The ability to reason about changes in the environment is crucial for robots operating over extended periods of time. Agents are expected to capture changes during operation so that actions can be followed to ensure a smooth progression of the working session. However, varying viewing angles and accumulated localization errors make it easy for robots to falsely detect changes in the surrounding world due to low observation overlap and drifted object associations. In this paper, based on the recently proposed category-level Neural Descriptor Fields (NDFs), we develop an object-level online change detection approach that is robust to partially overlapping observations and noisy localization results. Utilizing the shape completion capability and SE(3)-equivariance of NDFs, we represent objects with compact shape codes encoding full object shapes from partial observations. The objects are then organized in a spatial tree structure based on object centers recovered from NDFs for fast queries of object neighborhoods. By associating objects via shape code similarity and comparing local object-neighbor spatial layout, our proposed approach demonstrates robustness to low observation overlap and localization noises. We conduct experiments on both synthetic and real-world sequences and achieve improved change detection results compared to multiple baseline methods.
Given a sequence of observations as the source and the target, during streaming of the target sequence, the system takes in partial object point clouds from depth sensors and outputs changed objects on-the-fly in the target w.r.t the source.
(a): Given each partial object point cloud, Neural Descriptor Fields (NDFs) represent the object as a shape code encoding the full object shape and recover the object center from full shape reconstruction.
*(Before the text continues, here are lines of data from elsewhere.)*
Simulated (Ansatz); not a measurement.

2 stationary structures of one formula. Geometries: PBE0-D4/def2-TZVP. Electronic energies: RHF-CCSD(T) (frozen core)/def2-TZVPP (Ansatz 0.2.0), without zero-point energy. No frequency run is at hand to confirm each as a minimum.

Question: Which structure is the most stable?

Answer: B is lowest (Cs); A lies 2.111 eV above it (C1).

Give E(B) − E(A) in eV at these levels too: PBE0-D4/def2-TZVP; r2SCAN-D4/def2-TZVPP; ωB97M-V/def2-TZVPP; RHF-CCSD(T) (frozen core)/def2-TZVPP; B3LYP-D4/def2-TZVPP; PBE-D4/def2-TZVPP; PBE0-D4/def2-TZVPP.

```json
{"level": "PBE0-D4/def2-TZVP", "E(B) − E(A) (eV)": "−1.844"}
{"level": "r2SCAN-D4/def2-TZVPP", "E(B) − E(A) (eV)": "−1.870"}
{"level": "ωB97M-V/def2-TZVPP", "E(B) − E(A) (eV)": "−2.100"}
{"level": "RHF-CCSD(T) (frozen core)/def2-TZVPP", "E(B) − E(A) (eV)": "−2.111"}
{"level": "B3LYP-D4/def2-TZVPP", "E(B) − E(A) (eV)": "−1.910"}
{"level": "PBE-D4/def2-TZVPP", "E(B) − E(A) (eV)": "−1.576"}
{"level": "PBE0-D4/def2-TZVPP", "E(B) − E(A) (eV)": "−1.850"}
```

(b): Based on recovered object centers, observed objects are organized in a spatial object tree, which consists of two coordinate interval trees (Tx, Ty) and allows for fast query of neighboring objects.
(c)-(d): Corresponding neighborhoods of the current object are found from the source and the target object tree using object locations, where objects of similar shape codes are matched. For each matched object pair, object graphs of the neighborhood are constructed and compared to determine if the local object layouts are different, which implies a changed object.